In many ways a child's upbringing today is very similar to the upbringing they would have received in Medieval Europe. Much of what children learned, they learned from their mothers. They played with pets that included dogs, parrots, and tamed squirrels. At the same time children enjoyed hide and seek. They also played with dolls, wooden soldiers, assorted wind toys, and when they got older bows and arrows. Medieval children did not play with cats. Cats were considered to be satanic and were not found in the majority of medieval homes.

When noble boys and girls were 8 years old they were sent to be squires in other castles. Usually, this was the castle of a relative. There the boys learned to dance, play chess, and backgammon. They also received their first military training. At the same time noble girls were sent to another castle for what some might call a finishing school. There they learned to embroider, play music, weave, and cook. In addition, if they wanted to learn to read and write, they could. At the time poetic romance was very popular.

Following dinner nobles were known to offer entertainment for their guests. These entertainers included jugglers, minstrels, acrobats, trained dogs, storytellers, and contortionists. They also played blind man's bluff, ring-around-a-rosy, and a primitive form of tennis that was played with a leather ball. Playing dice, dancing, and chess were also very popular. They called dice the game of the Gods, and they were known to gamble away their clothes until they wore nothing at all.

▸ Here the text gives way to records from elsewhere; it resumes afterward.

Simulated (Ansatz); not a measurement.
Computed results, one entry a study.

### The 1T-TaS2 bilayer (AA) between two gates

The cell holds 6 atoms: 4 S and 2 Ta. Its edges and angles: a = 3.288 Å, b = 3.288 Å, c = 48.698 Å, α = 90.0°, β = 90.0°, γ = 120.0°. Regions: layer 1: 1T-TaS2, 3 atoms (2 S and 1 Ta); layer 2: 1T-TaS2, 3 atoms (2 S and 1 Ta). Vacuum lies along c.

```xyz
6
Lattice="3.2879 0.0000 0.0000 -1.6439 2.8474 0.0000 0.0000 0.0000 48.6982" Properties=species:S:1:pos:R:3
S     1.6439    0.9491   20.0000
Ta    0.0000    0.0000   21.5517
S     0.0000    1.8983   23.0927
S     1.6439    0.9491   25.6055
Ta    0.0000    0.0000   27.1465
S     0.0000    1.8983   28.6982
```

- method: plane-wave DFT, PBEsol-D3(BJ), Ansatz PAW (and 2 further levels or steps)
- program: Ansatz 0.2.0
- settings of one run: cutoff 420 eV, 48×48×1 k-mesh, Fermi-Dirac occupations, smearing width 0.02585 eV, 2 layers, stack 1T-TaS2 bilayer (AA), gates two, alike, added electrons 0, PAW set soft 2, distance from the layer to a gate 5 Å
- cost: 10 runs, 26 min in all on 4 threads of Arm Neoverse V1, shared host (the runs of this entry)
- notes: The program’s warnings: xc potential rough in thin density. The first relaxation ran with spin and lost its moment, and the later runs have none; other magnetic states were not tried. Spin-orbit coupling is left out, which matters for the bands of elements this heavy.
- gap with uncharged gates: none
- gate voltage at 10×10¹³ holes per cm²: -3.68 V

The most popular of all the aristocratic sports was hunting. Largely, they hunted on horseback for deer. At times, deer hunting was so popular that kings banned the peasants from the sport. During these times the forests were reserved for the nobles, even if the people were hungry. King Henry II of England went as far as to hang or mutilate poachers. Hawking and falconry were also very popular. Anyone who found a falcon or hawk and failed to return it to its owner was severely punished.

Knights practiced for war all of the time, and it was not much fun. Over time the concept of jousting tournaments developed. Tournaments provided the knights with the battle practice they needed while entertaining crowds at the same time. The first jousting tournaments featured large groups of knights who divided up onto sides according to where they lived. After receiving the signal they charged each other on horseback with their 20 pound lances leveled. Those that were knocked off their horses continued to fight on the ground. The knights that were defeated lost their horses and armor to the victor. During one tournament in Cologne, Germany, over 60 knights were killed in this type of tournament. Soon afterward the tournaments were scaled down and the armor became heavier and more protective. Before long, the tournaments featured just two highly skilled knights charging each other on horseback in an attempted to spear the other one in the head and knock him off his horse. After time these tournaments developed into festivals, and the men who jousted became professional athletes who made a good living. Plays were also popular. Mostly, they were used by the church to instruct the public which could not read or write. Most plays presented stories from the Bible. Plays that did not feature the Bible were about saints, or designed to teach moral values.